Why is Japan pouring money into Ukraine?
“If your gonna play with rattlesnakes, you better know what rattlesnakes do.” --Smokey Yunick.
What did Japan's Prime Minister Fumio Kishida, leader of a transparent, liberal democracy, hope to gain by shaking hands with Ukrainian President Volodymyr Zelensky, the head of one of the most corrupt autocracies in Europe?
On March 21, 2023, Prime Minister Fumio Kishida shook hands with former actor and comedian Zelensky in Kyiv. At a joint news conference, Kishida pledged $500 million in non-lethal military and other aid to Ukraine.
This aid is on top of over $7 billion previously pledged to Ukraine by Japan since the start of Russia’s “special military operation” against eastern Ukraine. In April 2023, Japanese Foreign Minister Yoshimasa Hayashi promised Ukrainian Foreign Minister Dmytro Kuleba an additional $7 billion in aid. To put Japan’s contribution in perspective, the United States has so far sent more than $77 billion to Ukraine, most of it as military aid.
In December 2022, Kishida promised to significantly increase defense spending over the next five years to counter an increasingly aggressive China and a nuclear-armed North Korea. Defense spending is competing among other high priority social programs. Whether Kishida will increase taxes, cut budgets or issue more debt is not clear. Fundamentally, the government is asking the Japanese taxpayer to “buy a hamburger today to be paid for next Tuesday.”

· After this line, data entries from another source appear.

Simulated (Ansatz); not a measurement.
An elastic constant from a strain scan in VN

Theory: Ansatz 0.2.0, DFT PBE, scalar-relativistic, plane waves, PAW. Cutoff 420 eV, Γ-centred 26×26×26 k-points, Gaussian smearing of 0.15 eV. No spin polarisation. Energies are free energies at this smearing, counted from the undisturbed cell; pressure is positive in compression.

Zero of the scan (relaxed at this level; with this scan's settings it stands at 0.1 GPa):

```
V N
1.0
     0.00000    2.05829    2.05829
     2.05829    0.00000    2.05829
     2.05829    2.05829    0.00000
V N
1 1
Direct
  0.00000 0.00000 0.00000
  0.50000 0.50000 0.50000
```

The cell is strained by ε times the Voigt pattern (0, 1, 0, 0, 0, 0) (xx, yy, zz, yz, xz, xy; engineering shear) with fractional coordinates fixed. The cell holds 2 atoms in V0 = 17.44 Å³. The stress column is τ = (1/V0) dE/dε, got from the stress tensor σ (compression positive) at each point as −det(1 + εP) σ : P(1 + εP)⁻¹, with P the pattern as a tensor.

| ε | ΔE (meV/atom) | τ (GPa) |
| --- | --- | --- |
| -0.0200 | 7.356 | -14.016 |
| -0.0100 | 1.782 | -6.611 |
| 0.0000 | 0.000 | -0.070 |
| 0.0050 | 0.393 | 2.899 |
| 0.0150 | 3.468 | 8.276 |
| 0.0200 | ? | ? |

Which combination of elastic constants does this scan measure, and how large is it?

Indeed, there are other pressing domestic priorities that could use an immediate heavy cash infusion. On July 3, 2023, the Asahi Shimbun reported that the body of “an elderly man on welfare who died alone” was left in his apartment in Tokyo’s Edogawa Ward two months after he died. The ward official responsible for the elderly man’s case stated, “I put off disposing of the body because I had other work to do.” The Asahi further reported that “his supervisor… also failed to confirm whether he [the case worker] had taken the necessary steps, such as burial procedures.” The Asahi noted that “statistics indicate that case workers are overloaded in urban areas” and work standards are below those set by law.
Japan is facing a rise in the proportion of those over 65 and Japanese are living longer. Japan compared to the U.S. has almost double the number of people over 65. Japan is also facing a decline in the number people in the workforce, with consequences to tax revenues and funding for government priorities, including defense.
Japan can ill afford to spend money on frivolity, on things that do not maintain her welfare and security. Perhaps $7 billion, or even $500 million, could be used to hire more case workers, to upgrade the communication system or further improve assistance to the elderly. Perhaps some of the $7 billion, or even $500 million, could be used to develop robotic systems to aid the elderly, to supplement “overworked” case workers.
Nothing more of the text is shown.